Robin Dewell continues his story of the Goild Bullion robbery at Croydon Airport in 1935 in the stye of the newspapers at the time:
GOLD THEFT CONVICTION.
_____________
SEVEN YEARS FOR | THREE
DAYS' TRIAL
“DANGEROUS MAN.” | IN CROYDON.
____________
After a trial lasting three days and
occupying seventeen hours, Cecil Swanland, a forty-seven years old
artist, of no fixed abode, was sentenced to seven years' penal
servitude by the Recorder of Croydon, when the jury found him guilty
of complicity in the in the theft of bullion from the strong room at
Croydon Aerodrome.
Two other men originally charged had
been discharged at different stages of the trial.
The Recorder in his summing up
referred to the point made by the defence that although six hours had
elapsed between the two visits of the police, the articles which
might have been regarded regarded as incriminating had not been
removed, “It is a most extraordinary thing in the history of
crime,'' he said “that in the most elaborately and cleverly devised
crimes, some stupid little thing is overlooked.”.
GUILTY!
After a retirement of about fifteen
minutes the jury found Swanland guilty.
During the absence of the jury The
Recorder expressed the view “That it was a farce to put a man up
for identification when he was perfectly well known to the witness.
He could not conceive why unless it was an attempt to make evidence
against the accused, and he deprecated any attempt to create
evidence”. He also characterised the evidence of an alleged
conversation in Brixton Prison as “the kind of evidence which I do
not like.”
-------------------
REVELATIONS!
[Taken from an article by Kirsty
Whalley in 2009]
Documents released from the National
Archives give an answer to the puzzle of how the gang got into the
strong room so easily. The police interviewed Mazzarda again in 1937
and he told them they had obtained copies of the strong room keys
from Burtwell Peters, the chief unloader, at the Aerodrome who was
paid handsomely for his part in the robbery.

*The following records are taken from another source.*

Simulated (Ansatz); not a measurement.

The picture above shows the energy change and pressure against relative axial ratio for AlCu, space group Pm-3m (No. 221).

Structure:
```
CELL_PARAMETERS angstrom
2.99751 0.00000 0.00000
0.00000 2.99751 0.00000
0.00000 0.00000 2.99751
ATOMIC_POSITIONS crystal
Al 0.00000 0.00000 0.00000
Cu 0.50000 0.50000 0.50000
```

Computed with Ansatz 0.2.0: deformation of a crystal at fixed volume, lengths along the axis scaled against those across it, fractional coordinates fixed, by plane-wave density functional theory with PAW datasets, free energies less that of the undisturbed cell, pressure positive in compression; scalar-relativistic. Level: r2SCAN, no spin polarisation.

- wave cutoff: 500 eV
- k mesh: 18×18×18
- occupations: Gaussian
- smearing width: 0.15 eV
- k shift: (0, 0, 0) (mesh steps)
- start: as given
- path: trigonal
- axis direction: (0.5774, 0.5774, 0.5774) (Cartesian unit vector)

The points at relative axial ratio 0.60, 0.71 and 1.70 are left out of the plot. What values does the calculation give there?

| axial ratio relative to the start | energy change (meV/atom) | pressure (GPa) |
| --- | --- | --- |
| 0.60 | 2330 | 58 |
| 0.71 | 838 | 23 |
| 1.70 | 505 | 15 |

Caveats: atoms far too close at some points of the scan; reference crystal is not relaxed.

Why Mazzarda should tell the police is
not clear; but not mentioned at the trial was that he was a getaway
driver for the notorious Sabini gang and probably felt his strong mob
connections would protect him.
Mrs Margaret Swanland, the convicted artist's stylish twenty-one year old wife, was evicted from her lodgings and moved in with her mother in Soho. She was known to have a substantial bank account after the robbery.